The Script Transformation part 1 – a simple Transformation

Fig 1: The Script Transformation

Fig 1: The Script Transformation

In this post I will be covering the Script Transformation. The sample package can be found here for 2005 and guidelines on use are here.

What does the Script Transformation do?

The question here should really be what can’t it do? The Script Transform fills in the gap when standard components don’t fit the bill by allowing you to create, consume or access rows and columns in the Data Flow and process them within VB.Net code (and also C# in 2008). This opens up a whole array of functionality to access as both VB.Net and C# are powerful and flexible languages. The Script Transformation can function as a Source (providing rows to the Data Flow), as a Destination (consuming rows from the Data Flow) or as a Transformation (changing or creating column values in the Data Flow).

Functioning as a Transformation, you aren’t restricted to just row in, row out operations either – you add new outputs, create multiple rows from single rows and create single rows from multiple rows. The capacity to do impressive tricks with your data is – well, impressive! Because of this array of options I will break each one out into a separate post. This first post will cover a simple one row in – one row out transformation.

Sadly there are some downsides to all this, two of which really stand out for me. The first of these is if you aren’t a programmer (I never moved much beyond VBA) then writing the code, debugging the code, or even knowing what can and can’t be done in the code can make working with this component a bit of a struggle. The second is you lose a lot of visibility over what is being done in the component – unlike with most other transforms there is no nice GUI to show what column is going where and what is being done to it. You need to be able to actually read the code to understand what is going on, and I must warn that the BI Monkey becomes one Angry Ape when code is insufficiently commented!
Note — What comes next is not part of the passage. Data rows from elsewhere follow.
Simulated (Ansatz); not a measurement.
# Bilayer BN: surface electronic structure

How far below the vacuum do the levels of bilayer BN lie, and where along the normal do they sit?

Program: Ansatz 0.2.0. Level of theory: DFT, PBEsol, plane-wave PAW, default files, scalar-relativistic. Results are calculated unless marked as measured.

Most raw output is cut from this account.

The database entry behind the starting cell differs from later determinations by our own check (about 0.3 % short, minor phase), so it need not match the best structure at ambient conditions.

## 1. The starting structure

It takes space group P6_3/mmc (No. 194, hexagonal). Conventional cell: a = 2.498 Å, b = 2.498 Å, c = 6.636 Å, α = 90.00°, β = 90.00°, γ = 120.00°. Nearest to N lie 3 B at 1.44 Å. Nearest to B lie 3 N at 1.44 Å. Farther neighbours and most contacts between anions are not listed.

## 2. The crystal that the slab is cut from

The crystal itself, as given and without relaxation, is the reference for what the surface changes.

Configuring the Script Transformation

It is fairly easy to set up the Script Transformation, but you need to use a little more of the Advanced Editor type features than basic developers are probably used to. Key actions are selecting input columns, defining output columns, choosing input variables and connection managers being used within the component.

First up simply check the columns from the Input that you want to access in the script component. By “access” I mean read or alter the value of.

b

Fig 2: Selecting the Input Columns

Second, define the output columns. If you are adding new columns to the Data Flow as I do in the example, click the “Add Column” button which becomes enabled when you select the “Output Columns” folder. Then name it and select the data type. By default when using a Script Transformation as a Transformation a single output Output 0 is created for you to add columns to.

b

Fig 3: Configuring the Output Columns

Finally (in this case – I won’t be using any connection managers here and will cover those in a future post) enter the variables you want to be able to access in the script – there are two options – ReadOnlyVariables and ReadWriteVariables. Fairly self explanatory – if you want to change the value of the variable in the script enter it into the ReadWriteVariables line – and if you don’t want the value to change enter it into the ReadOnlyVariables line. Two quick notes of warning – if there’s a space in your list of variables in the ReadOnlyVariables line it will cause an error in 2005 Script tasks. Secondly, remember variable names are case sensitive.

b

Fig 4: Specifying the Variables

The last thing you need to do is click on the Design Script button that will open your code editor. There is a commented section where you can add your code.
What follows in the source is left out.